On Tue, Mar 12, 2019 at 11:52 PM Eric Blake <eblake@redhat.com> wrote:
On 3/12/19 4:35 PM, Nir Soffer wrote:
We don't have a need to list or define snapshots since we managed snapshots on oVirt side. We want an API to list and redefine checkpoints.
But the proposed <domaincheckpoint> also has a <domain> subelement, so it has the same problem (the XML for a bulk operation can become prohibitively large).
Why do we need <domain> in a checkpoint?
The initial design for snapshots did not have <domain>, and it bit us hard; you cannot safely revert to a snapshot if you don't know the state of the domain at that time. The initial design for checkpoints has thus mandated that <domain> be present (my v5 series fails to redefine a snapshot if you omit <domain>, even though it has a NO_DOMAIN flag during dumpxml for reduced output). If we are convinced that defining a snapshot without <domain> is safe enough, then I can relax the checkpoint code to allow redefined metadata without <domain> the way snapshots already have to do it, even though I was hoping that checkpoints could start life with fewer back-compats that snapshot has had to carry along. But I'd rather start strict and relax later (require <domain> and then remove it when proven safe), and not start loose (leave <domain> optional, and then wish we had made it mandatory).
You keep mentioning snapshots, but we are not going to redefine snapshots, only checkpoints. We need to do this only because qcow2 does not store a chain of bitmaps, but un-ordered bitmaps without any metadata, so we need to remind libvirt which bitmaps we have in every disk, and what is the order of the bitmaps. We will be happy if we could just specify the bitmaps and disks in the backup API, and avoid rebuilding the checkopints history, just like we avoid rebuilding the snapshot history.
You can see here what we store in a checkpoint (based on your patches v2 or
v3):
https://ovirt.org/develop/release-management/features/storage/incremental-ba...
Which is:
vm_checkpoints table
- checkpoint_id: UUID - parent: UUID - vm_id: UUID - creation_date: TIMESTAMP
vm_checkpoint_disk_map table - disk_id: UUID - checkpoint_id: UUID
And no state of the <domain> at the time the checkpoint was created?

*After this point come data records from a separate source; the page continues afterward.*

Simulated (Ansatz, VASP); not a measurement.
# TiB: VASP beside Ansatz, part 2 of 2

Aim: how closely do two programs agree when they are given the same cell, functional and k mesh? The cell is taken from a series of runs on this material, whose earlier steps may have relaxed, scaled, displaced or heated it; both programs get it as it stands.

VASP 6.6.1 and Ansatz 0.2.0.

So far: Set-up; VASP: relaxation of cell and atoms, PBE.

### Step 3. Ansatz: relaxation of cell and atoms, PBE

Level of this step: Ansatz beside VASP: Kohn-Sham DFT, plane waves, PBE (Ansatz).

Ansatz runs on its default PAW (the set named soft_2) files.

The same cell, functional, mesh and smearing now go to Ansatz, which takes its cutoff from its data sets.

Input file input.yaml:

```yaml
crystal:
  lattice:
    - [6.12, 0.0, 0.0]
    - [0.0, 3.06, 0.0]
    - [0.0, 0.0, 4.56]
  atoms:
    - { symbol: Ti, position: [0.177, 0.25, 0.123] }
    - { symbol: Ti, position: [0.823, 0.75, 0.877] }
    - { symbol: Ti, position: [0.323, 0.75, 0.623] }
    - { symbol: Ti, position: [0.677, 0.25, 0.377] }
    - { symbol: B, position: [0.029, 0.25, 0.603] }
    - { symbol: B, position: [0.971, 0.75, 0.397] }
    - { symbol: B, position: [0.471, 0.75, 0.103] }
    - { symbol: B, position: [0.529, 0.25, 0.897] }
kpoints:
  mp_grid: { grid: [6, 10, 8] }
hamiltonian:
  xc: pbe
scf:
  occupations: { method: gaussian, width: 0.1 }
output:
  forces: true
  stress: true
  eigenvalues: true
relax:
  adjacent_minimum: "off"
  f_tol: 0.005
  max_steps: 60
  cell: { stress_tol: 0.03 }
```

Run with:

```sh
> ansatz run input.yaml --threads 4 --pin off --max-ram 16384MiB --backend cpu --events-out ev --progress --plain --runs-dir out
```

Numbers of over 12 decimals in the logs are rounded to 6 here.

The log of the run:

No, but the configuration of the VM is stored in oVirt, so the backup application can get this configuration from oVirt at the time of the backup.
Our use case is:
1. Start VM on some host 2. When oVirt starts a backup, it adds a checkpoint in oVirt database
And does this database preserve topological ordering? If not, why not?
Using the parent UUID we can create the correct chain in the right order, and this is what we send to vdsm. Based on this, vdsm will generate the
XML
for libvirt.
There is no domain info related to these checkpoints, and I hope we are not adding such requirements at this stage.
Rather, that requirement has been there in all of my drafts, and it sounds like you are trying to get me to relax that requirement to not need a <domain> during checkpoint metadata redefine.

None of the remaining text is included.